Friday, October 4, 2013

Every Asylum Seeker has a name

What do you think of the term 'boat people'? Note I didn't ask what you think of refugees, but the term itself. When you see or hear the term 'boat people', what immediately comes to mind?

For me, it's boats. Makes sense really. That's the first word. People, used almost as an afterthought.

So I think of boats - not people, not faces, not names and not stories. Boats.

I don't stop with boats. The people, the faces, the names and the stories follow afterwards. But my guess is I'm not the only person whose initial thought when faced with the term 'boat people' is boats.

And I don't think that's an accident.

The Guy Sebastian song, 'Get Along' contains the lyrics, 'And it's easy when they're faceless, to hate the other side.'

It's not only easy to hate people when they're faceless, it's harder to show compassion. We humans may not seem like it at times, but we really do care about other humans - that is when we see their faces, learn their names and hear their stories. Some may show more empathy than others. But the person who can look into someone's eyes and hear their story of suffering or pain or loss and not be moved in any way is rare.

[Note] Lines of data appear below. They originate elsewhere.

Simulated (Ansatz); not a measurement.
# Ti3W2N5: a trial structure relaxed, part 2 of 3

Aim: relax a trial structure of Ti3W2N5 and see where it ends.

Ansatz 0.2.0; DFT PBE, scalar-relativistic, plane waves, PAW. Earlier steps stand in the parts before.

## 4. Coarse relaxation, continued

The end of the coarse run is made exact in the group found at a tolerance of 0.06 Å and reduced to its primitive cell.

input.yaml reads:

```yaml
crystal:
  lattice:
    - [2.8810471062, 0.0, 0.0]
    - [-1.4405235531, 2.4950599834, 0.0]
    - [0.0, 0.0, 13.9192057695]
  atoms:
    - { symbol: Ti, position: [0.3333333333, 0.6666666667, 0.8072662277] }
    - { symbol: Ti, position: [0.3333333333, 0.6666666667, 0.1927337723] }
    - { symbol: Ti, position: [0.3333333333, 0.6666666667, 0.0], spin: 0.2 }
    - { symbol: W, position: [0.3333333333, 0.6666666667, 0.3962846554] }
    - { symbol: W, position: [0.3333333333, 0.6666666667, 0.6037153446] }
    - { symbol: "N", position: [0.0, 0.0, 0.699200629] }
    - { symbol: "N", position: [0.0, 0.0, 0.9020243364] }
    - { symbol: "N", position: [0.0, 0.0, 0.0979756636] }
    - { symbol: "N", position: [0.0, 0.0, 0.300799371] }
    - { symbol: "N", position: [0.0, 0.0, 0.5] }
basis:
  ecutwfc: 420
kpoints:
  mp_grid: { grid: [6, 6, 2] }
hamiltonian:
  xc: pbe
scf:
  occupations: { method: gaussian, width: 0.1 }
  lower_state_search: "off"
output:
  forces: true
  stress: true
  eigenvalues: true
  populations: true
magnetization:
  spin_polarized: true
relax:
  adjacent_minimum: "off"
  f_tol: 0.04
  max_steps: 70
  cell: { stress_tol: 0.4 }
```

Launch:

But if we generally care about individuals we're not so good about caring about strangers - particularly groups of strangers - whose names we don't know, whose faces we haven't seen and whose stories we haven't heard.

It's like the natural inclination to care about other humans stops - perhaps because in some way we stop seeing them as humans - or at least as humans the same as us. We've been doing it for hundreds of years. We say they're not like us - not civilised like us or not Christian like us or not intelligent like us or not feeling like us. We turn them into groups with labels, rather than seeing them as individuals. We refuse to hear their stories. We refuse to learn their names. We refuse to look into their faces.

And the more removed we are from those names and those faces and those stories, the easier it is not to care.

So how much easier is it to turn away from the plight of refugees when we see 'boats' rather than people? A boat is a thing, a mode of transport, a problem, a threat. A boat deserves no compassion, no empathy.

Those boats are filled with people - but it's so hard to care about those people when their names and their faces and their stories remain hidden from us.

The Gosford Anglican Church has had some very good signs up recently. But this one I think is my favourite:



Every Asylum Seeker has a name.

We may not ever learn their names. We may bundle them altogether in one group called 'boat people' and replace images of their faces with images of boats in our head. But their names don't disappear just because we give them a number and turn them into a statistic. Their faces don't become blurry just because we label them 'boat people'. And their stories aren't erased just because we haven't heard them.

And chances are - human nature being what it is - if we learnt their names and saw their faces and heard their stories, we would care.

So let's care anyway - as if we had learnt their names and seen their faces and heard those stories. Because those names and those faces and those stories still exist - even if we do try and hide them behind the term 'boat people'.